I have come across a bug in Views 2, drupal 6.12.
I have a View that displays the title, teaser (with html entities) and link to node. The language of the content is Greek (When I tested on Lorem ipsum text with html entities, there is NO problem, trim works as expected). When I set the teaser to be trimmed at say 320 characters, with Trim only on a word boundary and Add an ellipsis, the output is:
Σκεφτείτε να έλειπε ο γαμπρός από τον γάμο. Μόνη της θα παντρευόταν η νύφη; Αλώστε και η ίδια η λέξη «παντρεύομαι...
It stops at the second html entity. If I where to trim the teaser at 380 characters then it starts to render the entities correctly. The output is:
Σκεφτείτε να έλειπε ο γαμπρός από τον γάμο. Μόνη της θα παντρευόταν η νύφη; Αλώστε και η ίδια η λέξη «παντρεύομαι» δηλώνει την κατάσταση που θα βρεθεί η νύφη μετά το μυστήριο: Υπό του ανδρός. Κι όλα αυτά γιατί; Γιατί και ο γαμπρός έχει θέση στην εκκλησία. Δεν είναι το ίδιο φανταχτερός και βέβαια δεν έχει το ίδιο άγχος με τη νύφη. Μέσα από τις σελίδες του site...

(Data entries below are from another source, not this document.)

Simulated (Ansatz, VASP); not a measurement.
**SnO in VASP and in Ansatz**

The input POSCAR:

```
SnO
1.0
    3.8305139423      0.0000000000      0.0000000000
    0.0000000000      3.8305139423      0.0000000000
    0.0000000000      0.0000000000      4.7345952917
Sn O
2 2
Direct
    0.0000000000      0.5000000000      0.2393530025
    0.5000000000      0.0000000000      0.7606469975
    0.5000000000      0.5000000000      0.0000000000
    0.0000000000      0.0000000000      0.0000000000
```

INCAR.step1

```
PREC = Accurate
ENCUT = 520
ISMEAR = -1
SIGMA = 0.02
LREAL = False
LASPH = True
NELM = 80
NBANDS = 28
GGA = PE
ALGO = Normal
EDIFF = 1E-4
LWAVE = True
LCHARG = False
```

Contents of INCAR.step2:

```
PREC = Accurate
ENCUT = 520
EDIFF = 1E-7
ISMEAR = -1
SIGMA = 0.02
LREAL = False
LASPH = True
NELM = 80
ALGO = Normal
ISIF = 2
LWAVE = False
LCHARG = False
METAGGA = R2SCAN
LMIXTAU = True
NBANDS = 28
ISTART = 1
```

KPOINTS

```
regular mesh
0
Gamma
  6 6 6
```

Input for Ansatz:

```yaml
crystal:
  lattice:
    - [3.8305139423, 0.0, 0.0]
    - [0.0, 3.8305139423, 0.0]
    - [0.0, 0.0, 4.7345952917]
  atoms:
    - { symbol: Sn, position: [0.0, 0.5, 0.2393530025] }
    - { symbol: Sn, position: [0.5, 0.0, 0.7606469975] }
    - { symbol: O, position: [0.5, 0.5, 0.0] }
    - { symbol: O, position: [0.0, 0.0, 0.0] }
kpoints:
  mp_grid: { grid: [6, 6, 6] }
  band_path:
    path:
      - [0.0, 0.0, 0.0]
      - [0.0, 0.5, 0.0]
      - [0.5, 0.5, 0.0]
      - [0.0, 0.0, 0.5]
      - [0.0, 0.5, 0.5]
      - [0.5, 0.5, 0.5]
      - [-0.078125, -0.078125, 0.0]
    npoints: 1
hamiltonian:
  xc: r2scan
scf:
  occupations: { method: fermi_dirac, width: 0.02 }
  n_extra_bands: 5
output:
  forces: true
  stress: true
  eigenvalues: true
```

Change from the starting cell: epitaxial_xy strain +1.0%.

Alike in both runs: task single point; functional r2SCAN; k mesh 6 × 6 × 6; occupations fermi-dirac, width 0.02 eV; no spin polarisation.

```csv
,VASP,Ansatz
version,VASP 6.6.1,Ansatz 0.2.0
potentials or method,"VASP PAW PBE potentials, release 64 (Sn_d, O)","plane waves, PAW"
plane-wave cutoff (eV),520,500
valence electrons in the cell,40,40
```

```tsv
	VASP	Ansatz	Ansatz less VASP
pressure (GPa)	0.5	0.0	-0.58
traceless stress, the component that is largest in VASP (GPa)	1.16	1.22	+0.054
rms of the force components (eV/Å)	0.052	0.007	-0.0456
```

Now if I were to select not to Trim only on a word boundary the problem does not happen.
Selecting the Field can contain HTML does not change the output.
The text I have as seen in the fckeditor is:
<p>Σκεφτείτε να έλειπε ο γαμπρός από τον γάμο. Μόνη της θα παντρευόταν η νύφη; Αλώστε και η ίδια η λέξη «παντρεύομαι» δηλώνει την κατάσταση που θα βρεθεί η νύφη μετά το μυστήριο: Υπό του ανδρός. Κι όλα αυτά γιατί; Γιατί και ο γαμπρός έχει θέση στην εκκλησία. Δεν είναι το ίδιο φανταχτερός και βέβαια δεν έχει το ίδιο άγχος με τη νύφη. Μέσα από τις σελίδες του site μπορείτε να κάνετε μια πρώτη επίσκεψη «στην αγορά» παίρνοντας μια ιδία για τις τάσεις και τη μόδα.</p>
Any help would be appreciated.
Comment | File | Size | Author |
---|---|---|---|
#29 | 513396_trim_mb.patch | 2.76 KB | dawehner |
#25 | 513396_trim_mb.patch | 1.01 KB | yhager |
#8 | views-513396.patch | 744 bytes | jcisio |
#4 | yh.patch | 888 bytes | yhager |
#2 | yh.patch | 644 bytes | yhager |
Comments
Comment #1
dwb17 CreditAttribution: dwb17 commentedDoes anyone have any idea?
Comment #2
yhager CreditAttribution: yhager commentedThis is a problem with PHP unicode character handling. Can you say if the attached patch fixes this for you (it does for me, on Hebrew characters).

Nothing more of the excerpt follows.